The goal is to give you one place to work with:

  • The signals themselves (In Distress checkboxes), and

  • The prioritization layer (Distress Score) that rolls 30+ of those signals into a single 0–100 value.


Withing the In Distress category, you will see the below. (See Definitions)

Show In Distress criteria

  • In Foreclosure

    • Preforeclosure

    • Auction

    • Bank Owned (REO)

  • Underwater

  • Tax Delinquent

  • Expired Listing

  • Bankruptcy

  • Divorce

  • Pre-Probate

  • Probate

  • Death of Joint Tenant

  • Eviction

  • Code Enforcement

  • Property Vacant

  • Mailing Address Vacant

  • Out of State Owner

  • Property Liens

    • HOA Lien

    • Mechanics Lien

    • County/City Lien

    • State Property Lien

    • Federal Property Lien

    • Utility Lien

    • Hazardous Waste Lien

    • Abatement Lien

  • Personal Liens

    • Judgment

    • Support Judgment

    • Deficiency Judgment

    • Federal Tax Lien

    • State Tax Lien


In Distress vs Stand‑Alone Distress Criteria

The most important 5.0 behavior change is how In Distress (checkbox) criteria behave compared to distress criteria outside the checkbox control.

At a high level:

  • In Distress (checkbox group)OR logic inside the group, AND with the rest of your criteria.

  • Stand‑alone distress criteria (like Owner Details → Divorce, foreclosure fields, liens, etc.) → behave like normal criteria and participate in AND logic with the rest of your search.

1. In Distress checkbox criteria (OR logic within the group)

What it is

In Distress is a multi‑select checkbox that unifies 30+ distress signals into a single criteria control. Common options include:

  • Foreclosure pipeline: Preforeclosure, Auction, Bank Owned (REO)

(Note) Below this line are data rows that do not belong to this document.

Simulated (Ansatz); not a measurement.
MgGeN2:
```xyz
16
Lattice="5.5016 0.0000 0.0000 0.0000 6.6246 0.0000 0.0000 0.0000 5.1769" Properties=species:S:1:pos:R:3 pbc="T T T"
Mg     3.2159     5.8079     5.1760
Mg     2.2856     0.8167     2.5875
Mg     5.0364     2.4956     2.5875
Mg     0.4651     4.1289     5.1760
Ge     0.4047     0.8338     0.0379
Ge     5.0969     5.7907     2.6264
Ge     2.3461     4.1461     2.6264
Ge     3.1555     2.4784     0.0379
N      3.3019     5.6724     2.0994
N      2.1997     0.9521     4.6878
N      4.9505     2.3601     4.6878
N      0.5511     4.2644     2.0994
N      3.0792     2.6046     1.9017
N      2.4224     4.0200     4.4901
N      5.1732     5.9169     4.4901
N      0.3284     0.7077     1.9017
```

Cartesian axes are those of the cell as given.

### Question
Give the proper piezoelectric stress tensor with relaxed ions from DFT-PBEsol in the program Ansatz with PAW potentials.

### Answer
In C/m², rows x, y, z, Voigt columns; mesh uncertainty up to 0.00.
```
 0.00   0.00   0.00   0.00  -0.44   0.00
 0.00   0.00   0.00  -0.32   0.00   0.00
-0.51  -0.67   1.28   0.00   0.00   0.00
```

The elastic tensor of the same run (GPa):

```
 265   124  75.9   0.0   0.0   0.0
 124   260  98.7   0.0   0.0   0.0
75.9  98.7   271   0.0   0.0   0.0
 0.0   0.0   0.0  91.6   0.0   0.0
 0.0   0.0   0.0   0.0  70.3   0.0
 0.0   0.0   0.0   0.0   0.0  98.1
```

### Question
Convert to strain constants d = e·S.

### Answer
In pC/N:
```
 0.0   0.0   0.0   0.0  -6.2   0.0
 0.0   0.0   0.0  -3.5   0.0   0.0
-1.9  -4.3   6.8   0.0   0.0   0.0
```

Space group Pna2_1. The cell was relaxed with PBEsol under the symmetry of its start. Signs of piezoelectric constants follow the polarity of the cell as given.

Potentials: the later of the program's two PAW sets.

  • Financial stress: Underwater, Tax Delinquent, Property Tax Lien, Federal/State Tax Lien

  • Life events: Divorce, Probate, Death of Joint Tenant, Deceased Owner

  • Tenancy/condition: Eviction, Code Enforcement / Abatement Lien, Property Vacant, Mailing Address Vacant

  • Liens & judgments: HOA Lien, Mechanics Lien, County/City Lien, Hazardous Waste Lien, Judgments, Support Judgment, Deficiency Judgment, etc.

How the logic works

When you check multiple boxes inside In Distress:

  • The checkbox selections use OR logic within the group:

    • “In Distress = Foreclosure OR Tax Delinquent OR Probate …”

  • Then the entire In Distress group is AND‑ed with your other criteria:

    • Location, property type, equity, value, etc.

Example

In Distress: Foreclosure, Tax Delinquent, Divorce
Location: County = Maricopa
Property Type: SFR

Results = “All SFRs in Maricopa County that are in foreclosure OR tax delinquent OR divorce, or any combination of those.”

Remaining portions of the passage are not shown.